Last year, we identified European copyright reform as one of the main developments to watch for in 2015, and barely a month into the year this debate is already heating up. Coinciding with the release of a draft European Parliament report written by Julia Reda, Member of the European Parliament for the German Pirate Party, Copyright for Creativity (C4C) have also released their own new Copyright Manifesto this week.
We're taking part in Copyright Week, a series of actions and discussions supporting key principles that should guide copyright policy. Every day this week, various groups are taking on different elements of the law, and addressing what's at stake, and what we need to do to make sure that copyright promotes creativity and innovation.
C4C was formed in 2010 when a coalition of 36 groups representing users, libraries, educators, and industry issued its founding Declaration for Europe (EFF was amongst them, but we played no part in the drafting of its latest Copyright Manifesto).
Both the C4C Manifesto and Reda's draft report call for long-needed changes to European copyright law. These include the true harmonization of copyright rules across the EU's 28 member countries, the adoption of a broad, flexible copyright limitation akin to fair use in US copyright law, the reduction of the minimum copyright term to that required under international law, and the introduction of fairer rules on copyright levies and circumvention. We delve into some of these recommendations in more detail below.

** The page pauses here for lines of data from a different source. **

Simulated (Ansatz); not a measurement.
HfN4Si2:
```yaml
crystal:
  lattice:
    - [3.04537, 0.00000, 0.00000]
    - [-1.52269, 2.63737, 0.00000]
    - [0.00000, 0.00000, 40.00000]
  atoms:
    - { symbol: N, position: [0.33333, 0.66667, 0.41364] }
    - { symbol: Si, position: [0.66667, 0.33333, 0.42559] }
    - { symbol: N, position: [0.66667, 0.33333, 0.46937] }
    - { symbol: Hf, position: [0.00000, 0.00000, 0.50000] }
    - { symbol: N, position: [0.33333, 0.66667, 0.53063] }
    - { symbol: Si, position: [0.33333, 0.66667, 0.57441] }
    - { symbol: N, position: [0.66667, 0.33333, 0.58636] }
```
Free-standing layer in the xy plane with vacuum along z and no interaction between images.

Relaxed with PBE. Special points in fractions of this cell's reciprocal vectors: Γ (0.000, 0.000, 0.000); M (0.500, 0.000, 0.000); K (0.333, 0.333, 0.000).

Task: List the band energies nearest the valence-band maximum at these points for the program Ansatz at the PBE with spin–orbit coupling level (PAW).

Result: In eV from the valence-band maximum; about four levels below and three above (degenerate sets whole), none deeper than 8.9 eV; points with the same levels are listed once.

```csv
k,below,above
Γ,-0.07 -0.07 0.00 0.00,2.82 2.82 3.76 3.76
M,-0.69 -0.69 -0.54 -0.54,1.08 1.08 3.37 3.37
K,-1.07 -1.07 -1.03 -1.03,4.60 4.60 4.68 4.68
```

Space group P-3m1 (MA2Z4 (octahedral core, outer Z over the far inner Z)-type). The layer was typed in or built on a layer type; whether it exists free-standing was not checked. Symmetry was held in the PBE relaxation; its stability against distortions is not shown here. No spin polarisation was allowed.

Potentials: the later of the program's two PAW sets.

Unlike American law, which contains a broad fair use limitation, the 2001 European copyright rules provide a closed list of 22 limitations and exceptions from which member states can pick and choose (with the exception of one narrow compulsory exception for temporary copies). As C4C points out, this means that only half of the copyright system has been harmonized in Europe—only the rights of authors, but not those of users.
The result is that if you want to know whether a license is required for a certain digital use, you need to consult 28 different copyright laws. For example, Belgium allows copyright materials to be uploaded to a school intranet for purposes of illustration, whereas France and Germany do not. Such differences make the effort of offering digital services across Europe fraught with cost and difficulty. C4C writes:
This leads to the absurd situation where the safest approach for a European innovator is to move to the USA, take advantage of the real single market there and the ‘fair use’ approach to copyright, and come back to the EU once the service has developed to a stage that it can afford the legal fees, years-long procedures and unpredictable results of European court cases.
C4C recommend that this be addressed by making European copyright limitations and exceptions mandatory, not optional. Reda's draft report accords with C4C's Manifesto on this point, but she also makes the technical suggestion that there should be a single European-level copyright regulation, rather than a directive that sets standards to be implemented in 28 different laws (inevitably in slightly different ways).
Not only is the pick'n'mix of 22 closed copyright limitations and exceptions constraining for European countries, but since 2001 it has also become frustratingly outdated—preventing libraries, for example, from making digitized versions of works in their collections available remotely, and instead requiring that patrons travel to the library and seat themselves in front of a dedicated terminal.
C4C recommends that this should be overcome by the addition of an open, flexible copyright limitation based on a set of factors to be balanced, much like the fair use right in the United States; an argument that EFF has also made. Reda basically agrees with this in her draft report, but also points out the need for new (or better) limitations and exceptions covering particular uses.
Why would we need this, if we have fair use? Because there is a compelling argument that we should not have to engage in a fair use calculus merely to determine, for example, that it is lawful to take photographs of artworks located in public places; rather, this should be the subject of a black and white rule—as it is for example in Austria (but not in neighboring Italy). Reda calls for this to be allowed on a pan-European basis, and for similar targeted rules on data mining, research and education, and e-book lending. She also recommends a blanket copyright exception for works produced by the public sector (as exists in the US), as well as a rule clarifying the legality of hyperlinks.
Copying Levies and Circumvention
In its Manifesto, C4C joins the chorus of criticism of the broken and inconsistent system of copyright levies that most Europeans users pay on devices and media that can be used for copying—whether or not they are actually so used. C4C calls for a thorough analysis of the economics underlying the creation and dissemination of culture, and that if any levies can be economically justified, these should be made fairer and more transparent to the user.
Both C4C and Reda also criticize the fact that whilst fees are being collected on the assumption that private copying is taking place, much of this supposed private copying is not even technologically possible due to the use of DRM. Reda's ingenious solution is to make legal protection for DRM conditional on the publication of source code for the technology used. Although EFF opposes DRM altogether, a mandate to open the source code of DRM systems, along with broader exceptions for DRM circumvention, would provide a lifeline to some of those who are most affected by DRM, such as libraries, archives, and users with disabilities.
There is much more in the C4C paper and in Reda's report than can be covered in a short Deeplinks post, and both are worthy of a full read. Reda's draft paper has also been placed online for you to give your paragraph-level comments. The paper will be presented before the Legal Affairs Committee of the European Parliament on April 16, and before the full Parliament for a vote on May 20.